My memories of my birthdays as a child are of getting dressed in front of the fire on a cold winter morning, of snow brightness outside or dark so insistent that the lights inside couldn’t quite drive it away. Those mornings were drenched with the knowledge that the Christmas holidays were over, and the slog of winter lay ahead. But there was also a shimmer of excitement and of wonder, that often lead to me being overwrought by the time I’d had my party after school. It seemed there was so much going on in me and around me that I rarely managed to get the day without crying, despite my Mum’s annual warning that it was bad luck to cry on my birthday.
Later on, I seized on the fact that my birthday was considered by some to be Twelfth Night, enjoying the implications of its traditions of reversal, such as those included in William Shakespeare’s Twelfth Night, including a woman Viola dressing as a man, and a servant Malvolio imagining that he can become a nobleman. Still later, when diets, detoxes money worries and general exhaustion would often intrude on plans to celebrate, I always kept to a far off promise I made on those days of returning to school that I would not work on my birthday, often finding some small, personal way to celebrate, such as visiting a gallery, taking a novel to a cafe and reading all afternoon.
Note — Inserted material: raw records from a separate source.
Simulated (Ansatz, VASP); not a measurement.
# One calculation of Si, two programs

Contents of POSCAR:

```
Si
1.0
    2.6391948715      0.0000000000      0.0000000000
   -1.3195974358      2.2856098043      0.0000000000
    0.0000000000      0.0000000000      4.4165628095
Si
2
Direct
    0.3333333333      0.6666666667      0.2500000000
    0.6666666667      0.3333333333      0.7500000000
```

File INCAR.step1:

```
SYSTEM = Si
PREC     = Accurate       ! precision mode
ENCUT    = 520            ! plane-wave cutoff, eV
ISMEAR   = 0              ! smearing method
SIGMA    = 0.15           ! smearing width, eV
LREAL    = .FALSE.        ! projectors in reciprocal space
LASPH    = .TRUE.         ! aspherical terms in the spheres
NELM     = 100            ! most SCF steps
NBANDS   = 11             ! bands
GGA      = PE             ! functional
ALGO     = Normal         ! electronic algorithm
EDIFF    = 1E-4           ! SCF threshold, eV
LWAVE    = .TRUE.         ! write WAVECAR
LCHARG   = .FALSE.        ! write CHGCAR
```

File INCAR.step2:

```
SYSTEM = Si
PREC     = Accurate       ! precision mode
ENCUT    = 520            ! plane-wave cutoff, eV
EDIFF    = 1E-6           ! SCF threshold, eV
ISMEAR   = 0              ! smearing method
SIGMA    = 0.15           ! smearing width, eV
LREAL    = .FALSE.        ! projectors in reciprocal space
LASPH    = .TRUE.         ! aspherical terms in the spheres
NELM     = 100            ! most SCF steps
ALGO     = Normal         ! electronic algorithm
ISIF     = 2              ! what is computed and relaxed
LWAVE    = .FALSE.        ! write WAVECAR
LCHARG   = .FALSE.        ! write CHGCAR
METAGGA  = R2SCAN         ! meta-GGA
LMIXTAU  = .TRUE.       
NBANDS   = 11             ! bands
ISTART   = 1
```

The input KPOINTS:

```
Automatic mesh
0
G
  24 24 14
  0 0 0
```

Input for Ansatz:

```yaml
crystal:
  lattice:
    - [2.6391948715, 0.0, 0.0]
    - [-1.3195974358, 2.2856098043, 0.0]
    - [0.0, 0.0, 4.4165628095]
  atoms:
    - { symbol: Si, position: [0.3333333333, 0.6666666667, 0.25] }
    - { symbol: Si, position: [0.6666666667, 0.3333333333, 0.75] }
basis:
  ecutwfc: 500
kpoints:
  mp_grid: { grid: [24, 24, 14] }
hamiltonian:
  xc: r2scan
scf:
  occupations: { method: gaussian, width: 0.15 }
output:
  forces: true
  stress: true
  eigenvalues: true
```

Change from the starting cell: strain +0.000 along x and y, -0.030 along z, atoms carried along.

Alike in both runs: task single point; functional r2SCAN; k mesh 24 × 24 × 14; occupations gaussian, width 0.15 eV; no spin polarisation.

Thinking of those dark winter birthdays, the bleakness of winter that followed it, I think again of the line that has stuck with me over the Christmas period since I heard it referred to in a sermon I caught on the radio: “The light shines in the darkness, and the darkness has not overcome it.” I’ve repeated these words, which are in the Book of John, often since then – because some of the days have seemed very dark. But what is the light that shines in the darkness, the one that can’t be consumed? Is it the light and energy I see in all my younger selves who struggled against the elements of a winter birthday, but still managed to celebrate life? Is it in the parties and gatherings of friends in Athens, one of whom told me that although she felt something had changed over the past five years, there was still fun and celebration? Or the theatre space set up in the midst of the refugee camp in Calais? I don’t know if that stacks up against all the awful things that are going on, but last night I found myself talking about a woman in her eighties I once met who showed me the diaries she had kept as a teenager in London during the war. “Perhaps I should have been more serious,” she said as we looked through her entries about dances in the air raid shelter and her weekly visits to a dance hall. But wasn’t there something beautiful too about the fact that she was so determined to dance and have fun, just like any other teenager? I know there is so much more we need to do, but when times are dark, maybe light, joy and celebration can be seen as acts of defiance?